Sunday, September 20, 2015

Chippewa Moraine Recreation Area offers variety of day hiking trails to explore ice age

Ice Age Interpretive Center at Chippewa Moraine State Recreation Area.
Photo courtesy of Wisconsin DNR.
Day hikers can walk amid several lakes and ponds, all created during the last ice age, at the Chippewa Moraine State Recreation Area and Ice Age National Scientific Reserve near New Auburn, Wis.

The recreation area sits atop a 10-mile long moraine, a landform of rocks, gravel and debris pushed together by bulldozing glaciers. It was formed about 12,000 years ago as the most recent ice age came to an end in these parts.

To reach the recreation area, from U.S. Hwy. 53 in New Auburn, go east on County Road M. The rec area is in 7 miles; watch for signs for the David R. Obey Ice Age Interpretive Center, which is on the left/north. The interpretive center is a good spot to start any of the trails, as it offers several displays about the ice age and local natural and cultural history.

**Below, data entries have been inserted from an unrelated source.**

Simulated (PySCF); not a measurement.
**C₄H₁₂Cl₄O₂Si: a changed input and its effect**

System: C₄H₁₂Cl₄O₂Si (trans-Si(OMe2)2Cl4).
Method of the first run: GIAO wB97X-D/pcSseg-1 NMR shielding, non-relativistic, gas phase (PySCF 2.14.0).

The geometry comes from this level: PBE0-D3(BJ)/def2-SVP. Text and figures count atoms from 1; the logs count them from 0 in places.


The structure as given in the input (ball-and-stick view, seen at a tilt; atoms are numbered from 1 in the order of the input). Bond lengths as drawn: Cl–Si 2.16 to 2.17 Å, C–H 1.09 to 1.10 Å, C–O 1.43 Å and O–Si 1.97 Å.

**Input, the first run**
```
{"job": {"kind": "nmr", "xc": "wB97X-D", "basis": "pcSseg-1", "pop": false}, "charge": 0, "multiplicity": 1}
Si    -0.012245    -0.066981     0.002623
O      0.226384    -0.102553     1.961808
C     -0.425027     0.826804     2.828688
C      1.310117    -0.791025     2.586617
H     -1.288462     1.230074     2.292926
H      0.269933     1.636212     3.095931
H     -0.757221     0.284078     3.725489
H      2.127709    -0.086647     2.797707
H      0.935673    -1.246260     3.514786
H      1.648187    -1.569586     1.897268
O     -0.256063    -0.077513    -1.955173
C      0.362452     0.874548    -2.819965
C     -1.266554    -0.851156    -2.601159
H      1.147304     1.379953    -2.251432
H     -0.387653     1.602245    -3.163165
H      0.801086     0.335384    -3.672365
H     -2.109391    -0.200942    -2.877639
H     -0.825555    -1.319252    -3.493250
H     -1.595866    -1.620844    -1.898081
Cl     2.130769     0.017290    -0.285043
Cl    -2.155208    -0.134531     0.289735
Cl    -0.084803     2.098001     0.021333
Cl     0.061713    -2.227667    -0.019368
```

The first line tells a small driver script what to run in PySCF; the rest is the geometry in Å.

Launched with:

Among the trails to hike are:
Circle Trail – The 4.5-mile loop circles both North and Shout Shattuck Lake as well as several ponds. A variety of access points exist for the trail, but the interpretive center is a good spot to park and start the hike.
Dry Lake Trail – The 1.8-mile loop passes five ponds. It starts near the interpretive center.
Ice Age National Scenic Trail – The 1200-mile statewide trail runs roughly where the glacier reached its farthest southern extent during the last ice age. It cuts east-west across the recreation area. From the interpretive center, access it via the Circle Loop.
Mammoth Nature Trail –The 0.75-mile loop passes three ponds. It also starts near the interpretive center.